Now let’s say that you’re a pitcher. Juan Pierre. Manny Ramirez. Which player are you going to throw strikes to?

Kevin Goldstein’s excellent article reminded me of some research I’ve done on this subject, which got lost in the shuffle of PECOTA and Baseball Between the Numbers and everything else. Plate discipline is a skill. There’s some room for debate about whether it belongs under the broader umbrella of “hitting,” or whether it ought to be its own category, but either way it’s a skill. The problem is that unlike skills such as power or speed, which are well reflected in home run and stolen base totals, there is no clean, commonly-available statistical measure of plate discipline. As I’ll (hopefully) be able to persuade you, walk rate tells part of the story, but not the whole story. Looking at strikeout rate in addition to walk rate gives us a more robust view of a player’s hitting approach, but still doesn’t get to the core of the plate discipline issue.

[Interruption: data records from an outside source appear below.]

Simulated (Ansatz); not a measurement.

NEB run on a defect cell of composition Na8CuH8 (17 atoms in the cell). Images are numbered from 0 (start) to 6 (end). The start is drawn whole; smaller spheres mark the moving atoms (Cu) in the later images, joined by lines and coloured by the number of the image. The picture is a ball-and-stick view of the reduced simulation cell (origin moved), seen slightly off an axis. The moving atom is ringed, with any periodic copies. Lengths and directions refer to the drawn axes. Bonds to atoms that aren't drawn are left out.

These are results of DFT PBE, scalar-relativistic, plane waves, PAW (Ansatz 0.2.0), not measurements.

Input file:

I think of plate discipline as consisting of three, somewhat interrelated abilities:

  1. Swinging at good, hittable pitches.
  2. Not chasing bad, unhittable pitches.
  3. Managing the at bat.

The first two points should be self-evident. I’ve deliberately listed the “swinging at good pitches” skill first because it’s really the more important one; a hitter might get one really hittable pitch in his wheelhouse for every seven or eight thrown, and to fail to swing at it is a mistake of tragic proportions. Besides, a .000/.300/.000 batting line wouldn’t really be of much use. (However, I remain proud of my 8th grade recreational league performance of .250/.810/.250. Those weren’t just walks, by the way–several Craig Biggio style HBPs in there.).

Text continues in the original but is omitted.